23 September 2022

Not an Accident

Following an expose from the ICIJ, a law was passed by Congress to require greater transparency in corporate registration.

Rather unsurprisingly, the release of the database has been repeatedly delayed.  This is not a surprise.  The powers that be have no interest in outing their tax-dodging corrupt patrons, so they are slow walking this.

Systemic corruption much?

A key U.S. reform designed to halt anonymous companies hiding illicit activities and funds remains stalled in the U.S. Treasury Department two years after the FinCEN Files, a global money laundering probe led by the International Consortium of Investigative Journalists, spurred calls for strengthened safeguards.

Experts say the Treasury Department is badly behind schedule in implementing the law mandating the government to collect ownership data from companies operating in the United States. Transparency advocates who cheered the new law now worry that the delays are so severe that the all-important registry could remain unfinished by the next presidential election, and that a new administration might have less interest in implementing and defending the law.

“There is a lot of anxiety that the Biden administration will take the whole four years to finalize the rules setting up the beneficial ownership registry,” Elise Bean, an anti-corruption expert and former chief counsel of the U.S. Senate Permanent Subcommittee on Investigations, said. “It is hard to understand what is taking so long.”

………

In September of 2020, ICIJ, BuzzFeed News and more than 100 media outlets published the FinCEN Files, exposing more than $2 trillion worth of suspicious transactions flowing through the global financial system that U.S.-based banks that did little to stop. The project was named after the Treasury Department’s financial crime fighting office, the Financial Crimes Enforcement Network, or FinCEN.

Experts said the creation of a registry of company owners was key to curbing the sort of financial secrecy exposed by the FinCEN Files and other ICIJ investigations. Forcing company owners to identify themselves would help stem flows of dirty money through the U.S. financial system, which advocates have consistently flagged as notoriously opaque and vulnerable to money laundering.

Citing public outcry following the FinCEN Files’ release, U.S. lawmakers advanced a landmark anti-money-laundering bill called the Anti-Money Laundering Act of 2020, which included the Corporate Transparency Act. The law tasked FinCEN with setting up the new database and writing the detailed regulations that would undergird the system.

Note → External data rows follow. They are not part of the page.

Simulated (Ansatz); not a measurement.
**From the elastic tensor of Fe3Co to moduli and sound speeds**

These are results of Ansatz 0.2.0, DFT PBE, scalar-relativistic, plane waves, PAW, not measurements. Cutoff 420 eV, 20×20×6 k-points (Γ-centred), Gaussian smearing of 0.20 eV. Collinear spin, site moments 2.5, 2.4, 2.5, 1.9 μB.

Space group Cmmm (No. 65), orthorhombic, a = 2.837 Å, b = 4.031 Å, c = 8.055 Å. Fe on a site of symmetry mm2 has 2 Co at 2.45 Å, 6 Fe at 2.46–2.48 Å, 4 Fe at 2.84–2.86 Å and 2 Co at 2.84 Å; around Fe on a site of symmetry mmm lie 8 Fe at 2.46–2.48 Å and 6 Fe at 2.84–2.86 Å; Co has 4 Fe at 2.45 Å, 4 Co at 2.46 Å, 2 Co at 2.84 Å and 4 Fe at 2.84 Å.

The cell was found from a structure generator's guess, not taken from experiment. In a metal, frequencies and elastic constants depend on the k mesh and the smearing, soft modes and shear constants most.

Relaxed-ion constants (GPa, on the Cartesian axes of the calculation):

Those rules were supposed to be finished months ago, but so far, experts say, FinCEN has only proposed one of the three sets of rules needed to launch the ownership database. And even this first set — governing how the data will be collected and who must report company ownership — hasn’t been finalized, experts told ICIJ.

I am not sure if this corruption at the Presidential appointee level, or if it is at the civil service level, where decades free market absolutism has poisoned the culture, but this is clearly the result of a concerted to prevent this database from ever seeing the light of day.